Qualification for gainful employment as initial vocational education and training - will this remain the ultimate solution?
There is a growing interest in models of dual and alternating initial vocational education and training in view of the high youth unemployment rates in the southern EU Member States. Referring to the newly formulated EU strategy in the field of vocational training policy, however, the author warns against attempting to solve social problems in the short term by transferring the German initial training model. It becomes clear in the historical perspective that this particular arrangement has developed over many years and has entered in the course of time into highly complex interrelations with numerous other social subsystems. Despite the many benefits of the cooperative training system, the author concludes by pointing out that, even in Germany, the problems of youth unemployment and social integration of young people have not been fully solved yet and states the need for reforms.
Strategic course correction in European vocational training policy?

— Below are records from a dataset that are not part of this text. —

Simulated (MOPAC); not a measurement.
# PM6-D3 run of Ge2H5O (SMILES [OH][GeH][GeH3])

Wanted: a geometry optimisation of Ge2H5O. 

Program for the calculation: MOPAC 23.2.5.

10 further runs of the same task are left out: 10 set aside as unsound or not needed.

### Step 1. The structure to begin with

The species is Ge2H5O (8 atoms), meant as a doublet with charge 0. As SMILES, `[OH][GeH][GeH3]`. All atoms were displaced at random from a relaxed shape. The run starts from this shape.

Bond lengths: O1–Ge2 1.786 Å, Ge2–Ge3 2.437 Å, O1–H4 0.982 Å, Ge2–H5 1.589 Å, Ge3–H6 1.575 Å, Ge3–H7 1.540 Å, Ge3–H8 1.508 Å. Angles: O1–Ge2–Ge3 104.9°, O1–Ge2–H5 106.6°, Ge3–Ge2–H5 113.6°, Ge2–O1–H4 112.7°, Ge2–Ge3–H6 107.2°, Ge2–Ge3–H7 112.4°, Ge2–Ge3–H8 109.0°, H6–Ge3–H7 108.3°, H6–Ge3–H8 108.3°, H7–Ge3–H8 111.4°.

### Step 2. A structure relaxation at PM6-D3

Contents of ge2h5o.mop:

The "German dual system" of vocational education and training is a hot topic once again. Many countries are turning to German agencies for information about our education and training system. Under the title of "Vocational Education and Training in Europe. Perspectives for the Young Generation" the European ministers of education in a conference held on 10th and 11th December 2012 in Berlin focused once again on the catastrophic training situation and the extremely high unemployment rates that young people in many Member States of the EU, especially in the southern states of the Union, are confronted with. One notes with growing astonishment the memorandum adopted in this context in which the strategy for tackling the identified shortage is codified.1 The introduction reads: "Work based dual or alternance-based training is the focus of the strategic framework for European cooperation in education and training." Later in the text, this political orientation is confirmed once again: "We, the Ministers agree that dual or work based training should be examined so as to become of model of vocational education and training systems in Europe."
At this point at the latest the question arises to what extent the strategy formulated in the memorandum corresponds with the model of qualification for gainful employment, which so far the EU has proclaimed as its political mission and has striven to implement practically: the market-oriented training model of British provenance. If we try to interpret the text of the new memorandum according to usual concepts of occupational pedagogy, however, we cannot but understand the keywords "dual" and "alternance-based" as symbols for a radically different model of education and training that has developed distinct structures especially in Germany and France. Does this foreshadow a strategic course correction? We hope so.
Highly appreciated though the apparently quantitatively and qualitatively effective dual and alternance models clearly are, however, we should bear in mind that they are arrangements that have come about in a prolonged process of development, mostly in connection with specific national backgrounds, and that over the course of time have entered into highly complex relations with many other societal subsystems. As an integral part of national work cultures, these training structures can be copied and transfered only to a limited extent. Despite considerable material and human efforts, no country has succeeded in installing a "dual" training model on the German pattern.
Cornerstones of the German vocational education and training system
This incomparability is based essentially on three central fundamental elements which the system has generated during its development and which have persisted up to now:
- a robust control system,
- a specific model of socialization and
- an autonomous and independent system of legal regulations.
They are outlined below.
The corporatist control model
Unlike England and France, Germany did not respond to the decline of its pre-modern production system and training model with the development of a new form of qualification. The extensive restoration of the traditional form of the education of craftspeople within the system of estates, which was introduced in the high middle ages and since the last third of the nineteenth century has become the model for qualification for gainful employment below the level of the academic professions in the German cultural area, has, however, developed sustainable prospects for the future.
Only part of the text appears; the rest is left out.